The stranger came early in February, one wintry day, through a biting wind and a driving snow, the last snowfall of the year, over the down, walking from Bramblehurst railway station, and carrying a little black portmanteau in his thickly gloved hand.
The opening line of the story conveys more information that it might seem at first. The introduction of the main character of the story simply as “the stranger” will hold until Chapter 17. From the opening line to just a little past the midway point, the identity of the invisible man remains a mystery. And that is significant thematically because his literal invisibility is inextricably tied to his own self-appointed status as an outsider who has self-exiled himself from society. Weather conditions play a more prominent role than usual in this story as well and that is equally established strongly right from the beginning. Also worth noting is that the introduction of the protagonist is at point when he has already been invisible, which means this is not going to be a narrative trajectory about a misguided scientists becoming a mad scientist. The unnamed stranger will very quickly reveal he is more than halfway to that point already.
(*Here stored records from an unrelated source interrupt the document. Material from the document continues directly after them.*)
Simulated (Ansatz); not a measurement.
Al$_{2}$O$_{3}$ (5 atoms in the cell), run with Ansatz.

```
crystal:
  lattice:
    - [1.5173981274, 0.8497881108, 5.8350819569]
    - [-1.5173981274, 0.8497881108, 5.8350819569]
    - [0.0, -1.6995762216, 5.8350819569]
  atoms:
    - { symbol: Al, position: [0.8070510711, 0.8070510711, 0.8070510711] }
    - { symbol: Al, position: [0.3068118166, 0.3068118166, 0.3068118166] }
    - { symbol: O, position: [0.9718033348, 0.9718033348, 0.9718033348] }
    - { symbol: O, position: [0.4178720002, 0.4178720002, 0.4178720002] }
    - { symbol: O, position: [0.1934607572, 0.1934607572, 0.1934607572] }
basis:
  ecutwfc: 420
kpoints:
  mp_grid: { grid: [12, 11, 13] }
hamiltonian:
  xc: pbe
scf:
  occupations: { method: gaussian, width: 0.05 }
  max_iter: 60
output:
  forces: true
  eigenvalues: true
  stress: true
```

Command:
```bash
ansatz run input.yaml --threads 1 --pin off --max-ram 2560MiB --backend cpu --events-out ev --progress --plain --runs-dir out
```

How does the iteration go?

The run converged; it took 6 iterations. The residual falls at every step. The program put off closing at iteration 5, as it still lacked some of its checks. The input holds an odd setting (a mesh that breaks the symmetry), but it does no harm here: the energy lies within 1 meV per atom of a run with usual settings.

“Alone—it is wonderful how little a man can do alone! To rob a little, to hurt a little, and there is the end.”
Invisibility lures with the temptation of the great power that comes with being unseen, but that temptation leaves out the tremendous downside if one the power comes equipped with the ability to slip back into visibility at will. The power of invisibility is substantially reduced without the option for the alternative when desired and the dark side of the moon here is, well, being invisible even when you don’t want to be. This is not really a story about the power of invisibility that Griffin has convinced himself it is; it is rather about being the ultimate social outcast, the permanent outsider and the loneliness of total isolation.
“What is the good of the love of woman when her name must needs be Delilah?”
At times Griffin can be seem well beyond any hope of lucidity, driven to the brink of absolute madness by the irony of fulfilling his dream of invisibility only to watch it turn into a nightmarish existence. A good deal of this overcharged hysteria is based on whom he is dealing with. While with the simple villagers of Iping, Griffin is very quick to anger and rarely portrays himself as the rational, highly educated scientist. By contrast, when he is with an intellectual peer like Kemp, he tends acts less like a paranoid mad scientists and more like an appropriately suspicious well-rounded student who can encapsulate the great devastating paradox of his experience in Biblical metaphor. Translation: what good is being invisible if visibility is required to enjoy its power?
"He is mad, inhuman…the man’s become inhuman, I tell you.”
Kemp’s delineation of the Griffin as inhuman is said twice in Chapter 25, the first time at the beginning and then again in the short chapter’s closing sentences. There is a level of irony here, of course, relative to the title: how can an invisible man being human? But then that is precisely the point being; the title itself is ironic because it is a paradox. Invisibility by definition confers upon a thing an inescapable absence of substance. Forget the thing about a falling down in a forest with no one around and instead consider this: if a tree is surrounded by people and none of them can see it, it is really a tree? Is a human who is there bodily but cannot be seen truly human or something else? A monster? A mutant? Whatever it may be, the fact that it is to some extent inhuman is pretty difficult to argue with. This differentiation has potentials as yet unconsidered. The distant future may make invisibility a reality just as it may deliver the possibility that one day humans may be able to live with life-sustaining organs being artificial replacements. Can or should that person be considered as fully human as those without artificial organs? Of course, in this particular sense, Kemp is referring not to his physical being, but Griffin’s state of mind, but as a writer of speculative science fiction, Wells may have originated an ethical debate that could become very real one day.